Querying DAU/MAU over time (daily)

问题

I have a daily sessions table with columns user_id and date. I'd like to graph out DAU/MAU (daily active users / monthly active users) on a daily basis. For example:

Date         MAU      DAU     DAU/MAU
2014-06-01   20,000   5,000   20%
2014-06-02   21,000   4,000   19%
2014-06-03   20,050   3,050   17%
...          ...      ...     ...

Calculating daily actives is straightforward to calculate, but calculating the monthly actives e.g. the number of users that logged in the date-30 days, is causing problems. How is this achieved without a left join for each day?

Edit: I'm using Postgres.

回答1:

Assuming you have values for each day, you can get the total counts using a subquery and range between:

with dau as (
      select date, count(userid) as dau
      from dailysessions ds
      group by date
     )
select date, dau,
       sum(dau) over (order by date rows between -29 preceding and current row) as mau
from dau;

Unfortunately, I think you want distinct users rather than just user counts. That makes the problem much more difficult, especially because Postgres doesn't support count(distinct) as a window function.

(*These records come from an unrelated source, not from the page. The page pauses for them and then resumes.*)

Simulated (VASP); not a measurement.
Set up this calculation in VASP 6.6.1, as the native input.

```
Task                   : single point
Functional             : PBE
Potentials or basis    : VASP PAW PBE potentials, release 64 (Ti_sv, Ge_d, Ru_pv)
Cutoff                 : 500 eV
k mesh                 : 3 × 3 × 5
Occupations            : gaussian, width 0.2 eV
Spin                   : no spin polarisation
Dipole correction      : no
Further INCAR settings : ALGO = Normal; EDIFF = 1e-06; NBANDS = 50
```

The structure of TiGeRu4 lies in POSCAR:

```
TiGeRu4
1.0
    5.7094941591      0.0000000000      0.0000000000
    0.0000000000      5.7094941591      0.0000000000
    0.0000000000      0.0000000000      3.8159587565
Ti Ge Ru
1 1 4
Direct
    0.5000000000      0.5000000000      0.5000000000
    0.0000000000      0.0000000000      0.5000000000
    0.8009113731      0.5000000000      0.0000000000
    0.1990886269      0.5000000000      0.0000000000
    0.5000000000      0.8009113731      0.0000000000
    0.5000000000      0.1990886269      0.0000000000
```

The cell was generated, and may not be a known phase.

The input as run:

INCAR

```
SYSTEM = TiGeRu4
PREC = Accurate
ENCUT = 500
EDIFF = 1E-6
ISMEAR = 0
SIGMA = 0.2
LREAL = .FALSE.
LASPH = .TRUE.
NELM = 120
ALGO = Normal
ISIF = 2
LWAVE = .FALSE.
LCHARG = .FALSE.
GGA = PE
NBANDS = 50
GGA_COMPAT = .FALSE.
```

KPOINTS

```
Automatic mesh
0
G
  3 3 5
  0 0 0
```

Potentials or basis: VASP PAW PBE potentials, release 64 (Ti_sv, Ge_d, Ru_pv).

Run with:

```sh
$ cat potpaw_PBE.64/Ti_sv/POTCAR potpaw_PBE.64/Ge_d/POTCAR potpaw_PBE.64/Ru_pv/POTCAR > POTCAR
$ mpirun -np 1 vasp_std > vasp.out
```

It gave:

I think you have to do some sort of self join for this. Here is one method:

with dau as (
      select date, count(distinct userid) as dau
      from dailysessions ds
      group by date
     )
select date, dau,
       (select count(distinct user_id)
        from dailysessions ds
        where ds.date between date - 29 * interval '1 day' and date
       ) as mau
from dau;

回答2:

This one uses COUNT DISTINCT to get the rolling 30 days DAU/MAU:

(calculating reddit's user engagement in BigQuery - but the SQL is standard enough to be used on other databases)

SELECT day, dau, mau, INTEGER(100*dau/mau) daumau
FROM (
  SELECT day, EXACT_COUNT_DISTINCT(author) dau, FIRST(mau) mau
  FROM (
    SELECT DATE(SEC_TO_TIMESTAMP(created_utc)) day, author
    FROM [fh-bigquery:reddit_comments.2015_09]
    WHERE subreddit='AskReddit') a
  JOIN (
    SELECT stopday, EXACT_COUNT_DISTINCT(author) mau
    FROM (SELECT created_utc, subreddit, author FROM [fh-bigquery:reddit_comments.2015_09], [fh-bigquery:reddit_comments.2015_08]) a
    CROSS JOIN (
      SELECT DATE(SEC_TO_TIMESTAMP(created_utc)) stopday
      FROM [fh-bigquery:reddit_comments.2015_09]
      GROUP BY 1
    ) b
    WHERE subreddit='AskReddit'
    AND SEC_TO_TIMESTAMP(created_utc) BETWEEN DATE_ADD(stopday, -30, 'day') AND TIMESTAMP(stopday)
    GROUP BY 1
  ) b
  ON a.day=b.stopday
  GROUP BY 1
)
ORDER BY 1

I went further at How to calculate DAU/MAU with BigQuery (engagement)

回答3:

I've written about this on my blog.

The DAU is easy, as you noticed. You can solve the MAU by first creating a view with boolean values for when a user activates and de-activates, like so:

CREATE OR REPLACE VIEW "vw_login" AS 
 SELECT *
    , LEAST (LEAD("date") OVER w, "date" + 30) AS "activeExpiry"
    , CASE WHEN LAG("date") OVER w IS NULL THEN true ELSE false AS "activated"
    , CASE
 WHEN LEAD("date") OVER w IS NULL THEN true
 WHEN LEAD("date") OVER w - "date" > 30 THEN true
 ELSE false
 END AS "churned"
    , CASE
 WHEN LAG("date") OVER w IS NULL THEN false
 WHEN "date" - LAG("date") OVER w <= 30 THEN false
 WHEN row_number() OVER w > 1 THEN true
 ELSE false
 END AS "resurrected"
   FROM "login"
   WINDOW w AS (PARTITION BY "user_id" ORDER BY "date")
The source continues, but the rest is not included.